Friday 16 April 2010

Charlie's Many Avatars

charlie-chaplin Charlie is a very useful word for cryptic crossword setters. It can stand for:

  1. A foolish, credulous person
    Times 23798: Charlie seeks articles in fashion (7) FATHEAD
                         A & THE (articles) in FAD (fashion)

  2. The drug Cocaine
    Guardian 24378 (Arachne): Cocaine, crack and lithium finally ruin movie star (7,7) CHARLIE CHAPLIN
                                            CHARLIE (cocaine) CHAP (crack) Li (Lithium) N (finally 'ruiN') 

  3. The letter C – Charlie is the code for C in the radio alphabet
    Guardian 24525 (Chifonie): Boat for Charlie to deliver (6) CUTTER
                                             C (Charlie) UTTER (deliver)

  4. A man's name. Usually a famous person like Parker (Charlie Parker, the American jazz saxophonist), Chaplin (the English comic actor) or a Charles from the British nobility, such as Charles Edwards Stuart  (also known as known as Bonnie Prince Charlie).

    Guardian 24936 (Brummie): Lost keys for Charlie’s temporary refuge (4) SKYE (KEYS)*
    Refers to Charles Edwards Stuart who took refuge in the Isle of Skye.

In barred grid cryptics that use lesser-known word meanings, Charlie could even be a nightwatchman (obsolete), a moustache or a fox. An example:

Azed 1975: Charlie (old-fashioned), near so-and-so, can, protecting Her Majesty (13) NIGHTWATCHMAN
                 NIGH (near) TWAT (so-and-so), CAN around HM

Solve These

THC 2491: Charlie on straight and narrow? (9)
Guardian 24175 (Paul): He won something sweet, far more than a can of coke! (7,6)
Times 23912: Charlie upset love wearing novel footwear (7)

Related Posts:

If you wish to keep track of further articles on Crossword Unclued, you can subscribe to it in a reader via RSS Feed. You can also subscribe by email and have articles delivered to your inbox, or follow me on twitter to get notified of new links.


Khian said...

Hi Suchi,
Regards from Malaysia. Fairly new to cryptics, and stumbled upon your blog. Excellent site, and very informative.

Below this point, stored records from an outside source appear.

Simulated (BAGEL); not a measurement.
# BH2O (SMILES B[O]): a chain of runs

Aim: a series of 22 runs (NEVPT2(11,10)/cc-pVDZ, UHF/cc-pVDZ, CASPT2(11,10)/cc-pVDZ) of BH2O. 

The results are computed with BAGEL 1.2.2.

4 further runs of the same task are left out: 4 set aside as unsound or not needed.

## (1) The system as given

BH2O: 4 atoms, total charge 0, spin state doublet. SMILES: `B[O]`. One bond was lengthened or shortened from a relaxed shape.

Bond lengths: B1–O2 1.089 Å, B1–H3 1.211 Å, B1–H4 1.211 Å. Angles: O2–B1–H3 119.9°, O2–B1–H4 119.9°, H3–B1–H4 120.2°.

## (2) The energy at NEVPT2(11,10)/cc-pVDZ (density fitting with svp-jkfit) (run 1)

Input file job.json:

Charlie on straight and narrow? (9)

Still trying to work out the others

Shuchi said...

Hi Khian,

Welcome here, and CONSTRICT is perfect!

Hint for the Guardian clue: The answer is the name of a fictional character.

C.G. BHARGAV said...

Endless charm lies bottled in this product!

Anonymous said...

24175: Charlie Bucket

Not having read the book or seen the movie, was not aware of the name, but a little googling (based on the clue you had given) helped! (Is that cheating? :-))

anokha said...

Charlie upset love wearing novel footwear (7) GUMSHOE

Charlie -> MUG
Upset -> GUM
Novel -> SHE
Love -> O

anokha said...

More than Can -> BUCKET

Shuchi said...

@Bhargav: I hope the clue does not represent your opinion of Charlie meaning #2 :P

@Anonymous: I google a lot myself :) I read Charlie and the Chocolate Factory as I was curious to know what Roald Dahl wrote for kids - his stories for adults were so macabre! The wicked streak is palpable even in his children's books, I must say. A very compelling writer.

@anokha: Bravo! Is there any clue you cannot solve?

anokha said...

Yeah, MANY!!!!!!!!!!!!!!!!

Khian said...

Charlie upset love wearing novel footwear (7)

Isn't it a tad unfair to use an indirect anagram? MUG(*) => GUM
And, what about novel => SHE ?

I can live with Hardy girl, or Haggard novel, but there are literally thousands and thousands of novels.

Please can I have your view, for who am I to question the mighty crossword editors of the Times?


Shuchi said...

Hi Khian,

GUM is MUG reversed, not an indirect anagram. That's fair.

Novel = SHE is such a cliché that I think it makes the clue too easy than too tough. Of the many novels that exist only the popular ones with short names get used in daily puzzle wordplay. That narrows the scope considerably. Haggard novel won't work for the surface in any case. All in all I don't mind novel = SHE at all.

Khian said...

Thanks Shuchi. Still got a lot to learn, methinks.

Unknown said...

"Charlie's dead" used to mean your petticoat or underslip was showing. In the UK.